What am I going to do with you? And one more thing. If you want to see that SASE again, put your address in the center of the envelope, moron, not in the upper left hand corner.

Oh, the humanity!

Tuesday, April 20, 2010

A Tale of Two Endings

I have two signed books in my possession. One is Swann’s Last Song by Charles Salzberg. I met Mr. Salzberg at a NYC Pitch and Shop conference in March. He was the teacher of all things pitch-worthy/coach for our merry band of sixteen thriller/suspense/mystery writers hoping to entice an editor into reading our novels. It was a wonderful experience, and if you can afford it, it’s a lot of fun.

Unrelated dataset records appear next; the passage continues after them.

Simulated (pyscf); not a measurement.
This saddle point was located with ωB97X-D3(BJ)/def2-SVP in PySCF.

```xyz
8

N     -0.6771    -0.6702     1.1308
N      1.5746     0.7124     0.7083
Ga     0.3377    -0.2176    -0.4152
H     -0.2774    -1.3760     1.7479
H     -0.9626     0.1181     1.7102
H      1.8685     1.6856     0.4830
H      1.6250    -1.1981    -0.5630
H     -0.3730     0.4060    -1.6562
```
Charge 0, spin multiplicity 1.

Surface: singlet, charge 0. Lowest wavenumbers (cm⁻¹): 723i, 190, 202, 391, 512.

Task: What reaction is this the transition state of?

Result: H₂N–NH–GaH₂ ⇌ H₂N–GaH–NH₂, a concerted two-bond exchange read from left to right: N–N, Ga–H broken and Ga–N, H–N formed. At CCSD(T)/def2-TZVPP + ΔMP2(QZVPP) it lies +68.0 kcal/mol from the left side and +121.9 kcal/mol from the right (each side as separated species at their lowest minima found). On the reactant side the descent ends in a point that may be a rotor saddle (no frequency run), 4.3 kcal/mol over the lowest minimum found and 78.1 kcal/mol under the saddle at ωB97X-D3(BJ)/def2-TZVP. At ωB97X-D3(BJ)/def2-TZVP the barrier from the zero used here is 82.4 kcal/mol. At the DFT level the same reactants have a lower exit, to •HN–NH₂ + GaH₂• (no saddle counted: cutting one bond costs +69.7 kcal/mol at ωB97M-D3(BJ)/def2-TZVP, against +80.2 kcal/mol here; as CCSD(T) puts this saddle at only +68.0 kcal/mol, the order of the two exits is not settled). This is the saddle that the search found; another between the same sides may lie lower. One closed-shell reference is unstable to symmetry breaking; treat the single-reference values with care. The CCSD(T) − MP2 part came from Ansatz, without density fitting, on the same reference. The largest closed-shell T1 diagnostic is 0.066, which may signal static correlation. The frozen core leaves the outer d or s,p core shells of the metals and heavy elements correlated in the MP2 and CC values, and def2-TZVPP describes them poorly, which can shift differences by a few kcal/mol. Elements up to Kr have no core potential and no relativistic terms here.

The Swann in Swann’s Last Song is Henry, a skiptracer. Think of a low-end P.I. tracking down folks who have skipped out on their bills. Swann is skilled, but knows his place. That’s why he’s surprised when an attractive, Upper East Side dame asks him to solve her husband’s murder. Mrs. Janus and her request are out of his league, but she’s willing to pay handsomely for his services. Swann is not one to look a gift horse in the mouth, especially one smelling so seductively of lilacs.

Off he goes, on a journey that will take him out of New York City to the emotional wasteland of L.A., the jungles of Mexico, and a dreary, postwar Berlin. His target, Mr. Janus, is no ordinary antique dealer. Swann uncovers the dead man’s convoluted history of pseudonyms and personas that vary from rock star to Mexican revolutionary to a German spy in search of the lost bones of the ‘Peking Man.’ As Swann sinks deeper into the mystery, the case becomes an obsession—something to be solved at all costs—money, safety, and sanity be damned.

With all the adventure, change of locals, and layering in this mystery, Swann reminds me of a latter day Indiana Jones. Then I discovered this book was written in the 70s. The reason it stayed shelved is a story in itself. Salzberg explains his original intention for this book in Writer’s Digest. (Feb. 2009)

“People, I imagined, would be lulled into thinking they were reading a typical mystery but would then be jolted into realizing it was something more, a literary novel of ideas disguised as something they thought they recognized: the classic, American detective novel.”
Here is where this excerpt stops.